Your Friendly Neighborhood Home Economist
Betty Crocker, Aunt Sammy, and selling Culinary Authority in the 1920s
In the 1920s, the two most popular people in American culinary culture were both imaginary, one created by a consumer food packager and the other by a federal bureau of research and communications. You probably already know about the former: Betty Crocker first appeared in 1921 following a contest in the Saturday Evening Post (best known for its iconic covers by Norman Rockwell) inciting readers to complete a puzzle in order to win a prize from the Washburn Crosby Company (later known as General Mills). Her identity was part-fact, part-fantasy: her surname came from the company’s former director, William Crocker, while “Betty” was selected as a wholesome, all-American name. Crocker gained a voice before she had a face: a friendly, warm tone that reached through The Cooking School of the Air via the Minneapolis radio station WCCO. But Crocker was a composite creation of the home economists working for the company, ensuring that what General Mills shared spoke directly to ordinary women—their interests, anxieties, and unidentified needs.

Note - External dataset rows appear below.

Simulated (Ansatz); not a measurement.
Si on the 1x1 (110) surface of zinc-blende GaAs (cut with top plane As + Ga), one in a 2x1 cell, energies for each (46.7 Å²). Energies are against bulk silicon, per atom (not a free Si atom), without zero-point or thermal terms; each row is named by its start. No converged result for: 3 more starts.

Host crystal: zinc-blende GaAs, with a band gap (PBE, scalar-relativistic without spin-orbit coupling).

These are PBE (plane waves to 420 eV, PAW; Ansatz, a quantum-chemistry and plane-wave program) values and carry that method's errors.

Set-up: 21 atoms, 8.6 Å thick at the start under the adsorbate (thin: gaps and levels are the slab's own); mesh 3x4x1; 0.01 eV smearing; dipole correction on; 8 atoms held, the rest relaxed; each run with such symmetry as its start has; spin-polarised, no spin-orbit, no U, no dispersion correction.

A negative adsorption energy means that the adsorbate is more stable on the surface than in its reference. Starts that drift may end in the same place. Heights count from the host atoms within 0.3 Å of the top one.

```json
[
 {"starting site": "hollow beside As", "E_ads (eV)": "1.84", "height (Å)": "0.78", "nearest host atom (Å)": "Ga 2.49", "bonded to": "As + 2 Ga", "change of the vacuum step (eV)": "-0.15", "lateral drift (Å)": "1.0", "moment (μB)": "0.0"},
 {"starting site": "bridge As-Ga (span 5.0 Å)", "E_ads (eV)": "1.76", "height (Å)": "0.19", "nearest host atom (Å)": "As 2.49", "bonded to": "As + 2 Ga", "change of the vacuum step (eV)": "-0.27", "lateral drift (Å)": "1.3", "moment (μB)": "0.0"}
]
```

The first woman to voice Crocker on the radio was Marjorie Child Husted, who earned her degree in German and home economics from the University of Minnesota and directed Washburn Crosby’s home service department. Yet Husted never put herself at the forefront of the radio program, instead promoting Crocker as a mouthpiece for the company’s on-staff authority to the broader public. As Husted put it in 1948, in an article in the Journal of Home Economics titled “Would You Like More Recognition?”, her savvy was not in promoting herself, but in promoting the broader cause of home economics. “If you would really like more recognition for home economics,” she wrote, '“learn the ‘what,’ ‘how,’ and ‘when of public relations.” How home economists talked, it seemed, was even more important than what they had to say.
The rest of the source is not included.